Oil Futures Reverse Higher After US Rig Count Falls

Liubov Georges
By  Liubov Georges , DTN Energy Reporter

WASHINGTON (DTN) -- Reversing earlier losses triggered by a report suggesting the United Arab Emirates is considering leaving the Organization of the Petroleum Exporting Countries, oil futures on the New York Mercantile Exchange and Brent crude traded on the Intercontinental Exchange settled Friday's session higher following weekly data on U.S. drilling activity that showed another decline in active oil rigs, suggesting producers are slowing output in response to building inventories.

Oilfield service provider Baker Hughes on Friday said the number of active rigs drilling for oil in the United States declined for a third consecutive week this week, down eight to 592 -- the lowest total in six months.
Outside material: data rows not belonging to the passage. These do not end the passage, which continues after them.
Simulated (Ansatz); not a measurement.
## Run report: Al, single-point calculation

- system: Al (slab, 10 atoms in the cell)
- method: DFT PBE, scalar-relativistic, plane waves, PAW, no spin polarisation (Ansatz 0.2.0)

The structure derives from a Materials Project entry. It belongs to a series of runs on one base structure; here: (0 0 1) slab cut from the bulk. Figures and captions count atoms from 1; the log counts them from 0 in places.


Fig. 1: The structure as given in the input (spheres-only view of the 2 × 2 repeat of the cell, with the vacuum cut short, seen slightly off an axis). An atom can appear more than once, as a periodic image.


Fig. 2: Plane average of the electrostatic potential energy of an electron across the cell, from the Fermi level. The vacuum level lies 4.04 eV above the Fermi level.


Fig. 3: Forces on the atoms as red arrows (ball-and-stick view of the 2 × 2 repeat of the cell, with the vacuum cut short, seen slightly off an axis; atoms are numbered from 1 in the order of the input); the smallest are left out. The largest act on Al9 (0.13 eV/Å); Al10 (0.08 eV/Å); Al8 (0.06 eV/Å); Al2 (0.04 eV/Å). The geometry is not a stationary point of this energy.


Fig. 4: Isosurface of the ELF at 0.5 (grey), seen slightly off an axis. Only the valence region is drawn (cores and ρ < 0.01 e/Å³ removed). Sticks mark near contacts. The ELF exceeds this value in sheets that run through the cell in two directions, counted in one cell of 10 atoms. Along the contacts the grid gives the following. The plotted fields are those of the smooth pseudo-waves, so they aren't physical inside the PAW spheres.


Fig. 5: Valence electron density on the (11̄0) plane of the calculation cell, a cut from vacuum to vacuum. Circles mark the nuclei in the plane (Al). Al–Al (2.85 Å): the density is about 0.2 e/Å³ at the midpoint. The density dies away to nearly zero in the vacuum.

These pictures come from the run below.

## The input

The data reinforces the view that domestic producers are beginning to pull back on drilling activity amid a slowdown in the manufacturing sector of the U.S. economy, which is responsible for a large chunk of domestic oil consumption. Separate data released earlier this week showed business activity in the manufacturing sector contracted for the fourth consecutive month in February, with the headline index remaining at the lowest level since May 2020 when the economy was under nationwide lockdown.

What's more troubling, input prices paid by the producers jumped 6% from the previous month despite extremely weak demand, meaning parts of the economy are gradually entering into stagflation.

Friday's economic calendar was dominated by the Institute of Supply Management surveys on U.S. services activity that showed more resiliency compared to manufacturing, with the headline index little changed from the prior month at 55.1.

"Business Survey Committee respondents indicated that they are mostly positive about business conditions," said ISM in releasing the data. "Suppliers continue to improve their capacity and logistics, as evidenced by faster deliveries. The employment picture has improved for some industries, despite the tight labor market. Several industries reported continued downsizing."

The headline reading remains highly important, as the central bank wants to cool down the economy, but the markets and the Federal Reserve are paying even closer attention to the Prices Paid component, which reflects inflation. Input prices for service providers unexpectedly declined by 2.2% from the prior month.

Earlier in the session, oil futures came under selling pressure from a Wall Street Journal report suggesting U.A.E. is considering leaving OPEC over its rift with Saudi Arabia.

"Saudi Arabia and the U.A.E. have diverged on several fronts, competing for foreign investment and influence in global oil markets and clashing on the direction of the Yemen war," states the article.

WSJ claims the most intense disagreement between the two Gulf producers is over OPEC+ quotas that obligate the U.A.E. to pump much less oil than it is capable of, hurting its oil revenue. U.A.E. has invested heavily in its oil industry, and has long pushed to pump more oil, but the Saudis have said no, according to OPEC sources cited in the article. The potential for the U.A.E. to leave the OPEC+ coalition and increase oil production unilaterally initially pressed oil prices lower Friday morning, but the oil complex quickly recovered losses in afternoon trading.

On the session, NYMEX West Texas Intermediate April contract advanced $1.52 to $79.68 per barrel (bbl), while the international crude benchmark Brent contract for May delivery gained to $85.83 per bbl, up $1.08 per bbl. NYMEX RBOB April futures pulled higher $0.0504 to $2.7504 per gallon, and ULSD April futures advanced $0.0469 to $2.9131 per gallon.